Well, that also is a major oversimplification too.  You are not free to lie to a Federal investigator, for example; Martha Stewart found that out when she had to do jail time for it.  You are not free at the moment to go out and buy a hit of acid and get stoned out of your mind on it, although you were free to do so any time prior to October 15, 1966 and may become free to do so at any future time that the government decides that it's OK again to do it.  You were free to purchase alcoholic beverages in the U.S.A. anytime before Prohibition and anytime after it, but certainly not during it.  Investment banks were free to take in commercial banking deposits before Glass-Steagall and any time after the repeal of Glass-Steagall, but not during Glass-Steagall.  So many of your "freedoms" can be turned off and on like a tap, whether we are talking about pornography, dope, booze or financial and commercial activities, depending on the whims of the legislature from year to year.  That is just a simple fact of history, deny it as you will.  Laws can create new crimes out of previously innocent activities and laws can decriminalize what was formerly criminal conduct and make it suddenly legitimate. 

Your "freedom to succeed or fail" is basically measured out for you by your legislature.  The freedom to make a million bucks by selling dope no longer exists as it once did, but that's not to say it won't be restored again if your law-makers see fit to do so.

<<And news flash, despite your attempts to claim red is blue, the Government was undeniably at fault, at facilitating the economy crashing nose dive its currently taking. >>

I agree.  By standing back and doing nothing while their friends and paymasters in corporate America and Wall Street were getting away with murder and finally crashing the economy.

<<The completely poor regulating of Fannie & Freddie, the Government's practical mandate that banks and lending institutions grant loans to folks who had no business purchasing a home at the time, were all ticking time bombs.>>

Well, here we have a gray area.  As I understand the "mandate" I think all it did was loosen the restrictions on who could qualify as a borrower.  And however it was worded, it certainly did not and could not have mandated loans to "folks who had no business purchasing a home."  THAT is a pure absurdity.  No government anywhere in the world would authorize any such thing.   If anything, it probably loosened a few ratios, such as family income to total purchase price, or down payment as a percentage of purchase price, things like that.  The crux of the sub-prime mortgage loan crisis was the making of loans to borrowers who wouldn't have qualified by any standards, and the tailoring of mortgages (no repayment of principal or interest for one year!  for two years!) that was DESIGNED to sign up people who didn't even have the means to make the first payments.   NONE of this was authorized by Fanny or Freddy, despite the prevailing conservative mythology to the contrary.

<<And when the Dems took control of the pursestrings in 2006, the keg was lit.>>

Not only is that totally meaningless, it's complete bullshit.  What specifically are you implying when you say "the keg was lit?"  What specific actions did the Democrats take when they had "control of the pursestrings" that "lit the keg?"  That is just nonsense.  Be specific if you have anything in mind but the point as made is just infantile crap.
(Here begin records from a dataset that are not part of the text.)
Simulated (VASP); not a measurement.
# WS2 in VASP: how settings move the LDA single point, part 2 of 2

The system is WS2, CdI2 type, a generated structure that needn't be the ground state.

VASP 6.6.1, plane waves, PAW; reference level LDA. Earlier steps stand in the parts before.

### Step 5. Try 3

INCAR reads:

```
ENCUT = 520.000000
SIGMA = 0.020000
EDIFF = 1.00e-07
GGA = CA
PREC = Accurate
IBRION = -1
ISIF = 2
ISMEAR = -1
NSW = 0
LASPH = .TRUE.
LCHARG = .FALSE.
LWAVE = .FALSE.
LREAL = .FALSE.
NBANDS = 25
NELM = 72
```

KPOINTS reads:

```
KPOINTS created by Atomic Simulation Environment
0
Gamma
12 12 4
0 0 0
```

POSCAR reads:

For your information, one of the key factors in the melt-down, the repeal of Glass-Steagall, had already occurred in 1999, with full bi-partisan support.   The sub-prime loan industry had started even earlier than that, in the early 1990s.  You can Google Accredited Home Lenders, Inc. or Aames Financial, The Money Store or Lomas Financial Corp. for more details.  They sure as hell weren't just sitting there, waiting around for Fanny Mae to loosen up lending restrictions.  That's just more conservative bullshit, invented after the fact to blame the melt-down on government "interference."   The pile of shit known as sub-prime mortgages was well underway by the mid-nineties.  Mortgage bonds ("mortgage-backed securities") had been around even longer, since the mid-to-late nineteen-seventies, but they were relatively safe investments then, since the quality of the individual mortgages in each bond had to conform to the regulations laid down by Fanny and Freddy (the loosening of which subsequently contributed to, but did not cause, the whole catastrophe that followed.)  The infiltration of sub-prime mortgages into mortgage bonds began as soon as a mass market in sub-prime mortgages had developed, which, as I said, was around the early 1990s.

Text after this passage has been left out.